This tells us that environment makes a difference to the development of potential. It requires extra effort to erase this gap. This means greater investment in those families in order to bring all children to the same starting line of opportunity.

It is important that this is understood. Too often when extra resources are dedicated to services and programmes for those struggling on low incomes there is a muttering and even open hostility voiced at the notion that somehow others are getting something for nothing.

This is sometimes accompanied by cries of 'separatism' as if giving to one group has in some way taken something from you.

This can be described as Bunkum of the first order. We need to give all children an equal chance in education, health and social justice.

Inequities are defined as 'a lack of fairness and justice'. The related synonyms give more clues; unfairness, injustice, unjustness, one-sidedness, partisanship, partiality, favouritism, bias, prejudice, discrimination.

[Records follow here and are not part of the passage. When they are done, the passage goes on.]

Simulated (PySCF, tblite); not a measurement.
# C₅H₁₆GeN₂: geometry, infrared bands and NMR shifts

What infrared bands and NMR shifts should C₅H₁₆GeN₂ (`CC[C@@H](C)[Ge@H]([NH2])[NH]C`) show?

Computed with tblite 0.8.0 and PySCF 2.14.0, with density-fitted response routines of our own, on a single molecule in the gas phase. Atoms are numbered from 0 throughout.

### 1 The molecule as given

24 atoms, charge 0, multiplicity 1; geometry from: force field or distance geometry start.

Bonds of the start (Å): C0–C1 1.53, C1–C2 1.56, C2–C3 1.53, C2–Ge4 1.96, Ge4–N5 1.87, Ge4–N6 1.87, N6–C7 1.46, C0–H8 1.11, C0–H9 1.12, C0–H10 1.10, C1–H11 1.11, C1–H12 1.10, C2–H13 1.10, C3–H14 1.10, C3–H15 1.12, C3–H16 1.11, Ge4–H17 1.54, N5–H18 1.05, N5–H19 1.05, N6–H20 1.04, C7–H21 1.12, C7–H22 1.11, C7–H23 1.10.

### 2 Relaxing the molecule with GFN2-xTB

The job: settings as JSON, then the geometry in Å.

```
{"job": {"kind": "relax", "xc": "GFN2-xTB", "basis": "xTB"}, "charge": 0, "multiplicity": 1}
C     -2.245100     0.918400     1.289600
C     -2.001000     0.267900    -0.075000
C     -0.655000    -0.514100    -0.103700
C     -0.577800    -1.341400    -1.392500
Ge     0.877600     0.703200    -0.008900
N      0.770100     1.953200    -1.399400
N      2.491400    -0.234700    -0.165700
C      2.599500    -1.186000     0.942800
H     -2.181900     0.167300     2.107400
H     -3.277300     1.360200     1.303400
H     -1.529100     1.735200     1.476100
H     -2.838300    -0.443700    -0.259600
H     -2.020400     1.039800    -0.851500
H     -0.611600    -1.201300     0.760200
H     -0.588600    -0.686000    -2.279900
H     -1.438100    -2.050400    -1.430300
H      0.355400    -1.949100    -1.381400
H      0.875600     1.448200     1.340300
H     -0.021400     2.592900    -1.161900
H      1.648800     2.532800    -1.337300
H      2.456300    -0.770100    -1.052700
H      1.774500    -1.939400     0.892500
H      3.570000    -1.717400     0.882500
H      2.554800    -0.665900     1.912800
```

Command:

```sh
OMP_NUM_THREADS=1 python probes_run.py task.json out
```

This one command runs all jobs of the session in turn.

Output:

The other side to this story is the sad fact that NZ has become the nation of the Long Right Rip Off. Evidence of this rapacious approach can be seen in the methamphetamine house furore.

It seems that meth clean-up services have been charging huge prices to decontaminate houses despite there being no real risk to tenants accept where methamphetamine was being produced on the premises.


Scare tactics have brought in massive sums of money with what appears to be no ethical thought given to the honesty of this practice.

Now we have sharks circling the insulation requirements geared towards improve housing quality ready it seems to charge huge fees regardless of whether this is can be justified.

The reluctance for insurance companies and EQC to finalise payments on quake damaged and shoddy repair work in Christchurch does not shine a favourable light on how we do business.

This week we have seen the emerging problem created by logging practices on the East Coast as millions of logs dragged by flood waters have stacked up against bridges and ocean accesses.

The cost of removing them will be high and it is uncertain how the forestry industry will contribute to this clean up linked to logging practices driven by taking profits and leaving others to fix the problems they have created.

One of the companies has put up their hand to help. Good on them but this is but one more incidence of environmental consequences being left behind for taxpayers to deal with.

I could add the Americas Cup to this line up of rip offs but that is a racing ahead of teachers, nurses, doctors and social workers when it comes to requiring millions of dollars to float their boat.